Several years ago, I started a document which sits on my computer desktop, and it contains some of the most impactful lessons I've encountered. It is filled with mostly one-liners about leadership, followership, professionalism and general life lessons that have been important to me over the years.

It's too long to include in its entirety, but here are the first few. The document is titled, "Kill the Baby Godzillas." These are lessons I've learned from other sources, so you may see some resemblance to much more successful people than me.

Kill the baby Godzillas
One of the true tests of leadership is the ability to recognize and correct a problem before it becomes an emergency. If you've ever seen any of the Godzilla movies, the first time the villagers come into contact with Godzilla is when it's just an egg, and would be easily destroyed. They discuss and consider, they form a tiger team and before they can act, the egg hatches. The villagers start all over again with discussing and tiger teaming, and suddenly the monster is too big to control.

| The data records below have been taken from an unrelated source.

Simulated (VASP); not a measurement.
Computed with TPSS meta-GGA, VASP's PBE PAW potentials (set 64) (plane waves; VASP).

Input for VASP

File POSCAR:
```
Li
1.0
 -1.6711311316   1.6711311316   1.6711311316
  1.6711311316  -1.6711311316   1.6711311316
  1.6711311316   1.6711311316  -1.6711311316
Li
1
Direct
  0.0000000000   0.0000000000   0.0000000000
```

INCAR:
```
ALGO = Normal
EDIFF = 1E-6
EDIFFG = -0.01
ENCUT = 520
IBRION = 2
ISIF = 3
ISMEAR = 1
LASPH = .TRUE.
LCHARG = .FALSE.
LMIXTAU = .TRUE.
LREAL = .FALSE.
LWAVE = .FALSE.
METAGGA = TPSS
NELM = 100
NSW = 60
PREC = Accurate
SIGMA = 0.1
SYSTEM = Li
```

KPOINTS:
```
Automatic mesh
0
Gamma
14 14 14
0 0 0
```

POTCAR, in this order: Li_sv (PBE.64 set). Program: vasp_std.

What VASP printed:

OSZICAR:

Treat problems as though they are Godzillas. If you don't address them early while they are manageable, they will continue to grow until they are too large for you to deal with.

What interests my boss fascinates me
I say this so often that the folks on my staff are starting to repeat it. This is obviously about following rather than leading, but following is a crucial aspect to leadership. The point of this dictum is that we have a responsibility to help our leaders realize their vision. So when they say something, our job is to flesh it out and determine the details necessary to make it a reality. When your boss asks if we can do this or how do we do that, never answer, "We can't because of...." Instead, answer, "Yes, if...."

It's not about you, ever again
Jack Welch, former chairman and CEO of General Electric said, "Before you are a leader, success is all about growing yourself. When you become a leader, success is all about growing others." As soon as you become responsible for another person, whether it's as a first line supervisor, first sergeant, flight or squadron commander, your priorities from that point forward are to the people you supervise. From that point forward, you are evaluated by how well you take care of your people, not how well you can take of yourself. But don't worry.....

Your people will make you famous. Our job as leaders is to make sure that our people have the resources, the training and the opportunities to succeed. We remove obstacles and create pathways to success. If you take care of your people, the mission will magically take care of itself. If the people you lead trust that you have their best interest at heart, and you are dedicated to them, they will move mountains to help you achieve your goals or realize the organizational vision.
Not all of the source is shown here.